This architecture takes care to ensure that there is a single source of truth and uni-directional mutations. This means that Rosé and the source files always have the same metadata. If the source files change, rose cache update is guaranteed to rebuild the cache such that it fully matches the source files. And if rose cache watch is running, the cache updates should happen automatically.

This has some nice consequences:

  • External tag editing tools do not conflict with Rosé. If an external tool modifies the audio tags, Rosé will not overwrite those changes.
  • Rosé is easily synchronized across machines, for example with a tool like Syncthing. As long as the source files are in-sync, Rosé's read cache will match.
  • Rosé has no ambiguous conflict resolution between audio tags and its own state, because the audio tags are the state. Regardless of how the cache drifts from source files, that drift can always be automatically resolved simply by rebuilding the cache.

Frontends

At its core, Rosé is a library that manages its state and exposes functions for managing music. Alongside the library are two frontends: a CLI and a Virtual Filesystem. These two frontends are organized to be consume the library but not be part of it. This is visible in Rosé's package structure: rose, rose_cli, and rose_vfs.

Theoretically, other frontends can be built on top of the rose library in the future, such as a mpd daemon or a subsonic API.

Release & Track Identifiers

Rosé assigns a stable UUID to each release and track in order to identify them. The UUIDs are also used to track membership in collages and playlists.

These UUIDs are persisted to the source files:

  • Each release has a .rose.{uuid}.toml file, which preserves release-level state, such as New. The UUID is in the filename instead of the file contents for improved performance: we can collect the UUID via a readdir call instead of an expensive file read. The release UUID is also written to the nonstandard rosereleaseid audio tag for increased robustness to partial data loss and race conditions.
  • Each track has a nonstandard roseid audio tag that contains the track UUID. This tag is written to the source audio file.

Therefore, provided that other programs do not erase the UUID, Rosé will be able to identify releases and tracks across arbitrarily drastic directory and file renames and tag changes. Rosé does not depend on the source directory's filenames or tags remaining static; the source directory can be freely modified. The only constraint is that each release must be a directory in the root of the music_source_dir.

Virtual Filesystem

We use the llfuse library for the virtual filesystem. llfuse is a fairly low-level library for FUSE, which leaves us to work with system-level concepts such as inodes.
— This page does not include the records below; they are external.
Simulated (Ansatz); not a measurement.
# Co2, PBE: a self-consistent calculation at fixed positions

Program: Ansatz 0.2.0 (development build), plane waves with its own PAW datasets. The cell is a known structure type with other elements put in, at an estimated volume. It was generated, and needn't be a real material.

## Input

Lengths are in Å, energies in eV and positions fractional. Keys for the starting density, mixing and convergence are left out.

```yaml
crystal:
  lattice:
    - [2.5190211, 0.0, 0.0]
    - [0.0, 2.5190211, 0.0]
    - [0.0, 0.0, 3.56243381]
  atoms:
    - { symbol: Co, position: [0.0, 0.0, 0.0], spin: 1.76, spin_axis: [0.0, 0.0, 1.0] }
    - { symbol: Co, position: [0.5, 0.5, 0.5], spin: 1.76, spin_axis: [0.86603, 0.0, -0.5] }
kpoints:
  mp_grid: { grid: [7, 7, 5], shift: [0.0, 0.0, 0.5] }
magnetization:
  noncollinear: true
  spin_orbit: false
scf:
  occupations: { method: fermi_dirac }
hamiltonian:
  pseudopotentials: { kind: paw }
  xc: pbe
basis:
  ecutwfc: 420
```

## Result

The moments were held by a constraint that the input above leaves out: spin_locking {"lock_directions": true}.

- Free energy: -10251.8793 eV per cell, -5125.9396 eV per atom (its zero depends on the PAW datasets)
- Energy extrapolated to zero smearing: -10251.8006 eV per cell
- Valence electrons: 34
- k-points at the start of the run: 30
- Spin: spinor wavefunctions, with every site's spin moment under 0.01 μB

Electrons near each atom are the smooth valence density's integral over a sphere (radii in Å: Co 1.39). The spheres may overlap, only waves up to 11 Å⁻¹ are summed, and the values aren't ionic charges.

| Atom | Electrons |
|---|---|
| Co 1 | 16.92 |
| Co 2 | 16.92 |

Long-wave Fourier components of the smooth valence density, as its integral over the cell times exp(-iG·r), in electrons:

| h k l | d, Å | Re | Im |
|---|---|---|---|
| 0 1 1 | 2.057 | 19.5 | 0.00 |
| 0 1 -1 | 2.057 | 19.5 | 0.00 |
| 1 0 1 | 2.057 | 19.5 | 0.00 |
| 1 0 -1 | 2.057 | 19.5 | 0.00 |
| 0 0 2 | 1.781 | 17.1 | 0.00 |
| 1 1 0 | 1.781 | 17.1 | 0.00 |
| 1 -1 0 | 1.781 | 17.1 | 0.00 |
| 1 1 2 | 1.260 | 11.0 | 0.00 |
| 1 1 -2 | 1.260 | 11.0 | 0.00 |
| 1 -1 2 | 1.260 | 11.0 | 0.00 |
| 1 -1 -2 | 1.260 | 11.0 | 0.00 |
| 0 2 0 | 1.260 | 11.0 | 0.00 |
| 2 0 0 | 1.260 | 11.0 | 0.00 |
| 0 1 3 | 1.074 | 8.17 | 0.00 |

Though these concepts have much to do with filesystems, they have little to do with Rosé. Thus, we have split the Virtual Filesystem code into two main layers:

  1. RoseLogicalCore: A logical core of Rosé's domain logic, which exposes syscall-like functions at a higher semantic level.
  2. VirtualFS: A wrapper around RoseLogicalFS that translates syscalls into Rosé's semantics, manages inodes, caches for performance, and "lies" a little so that user tools work transparently.

There are a few other useful classes as well. Because the virtual filesystem interface is object oriented, the entire virtual filesystem module is organized following object orientation principles. We favor composition over inheritance ^.~

Ghost Files

Some of Rosé operations break the conventional expectations of a filesystem. Most operations are still decent, but the following two diverge pretty heavily:

  1. Adding a release to a collage
  2. Adding a track to a playlist

When we add a release to a collage, we take the mkdir call and translate that to an add_release_to_collage call. Afterwards, the release is in the collage. And the tracks of the release magically appear inside the directory afterwards, since that directory is simply the release.

However, a command like cp -r immediately attempts to then replicate files into a supposedly empty directory, and errors. Strictly speaking, nothing's wrong. Though cp errors, the release has been added to the collage, and the next ls command shows that the release has been successfully added to a collage. But it is quite nice when basic tools work without erroring!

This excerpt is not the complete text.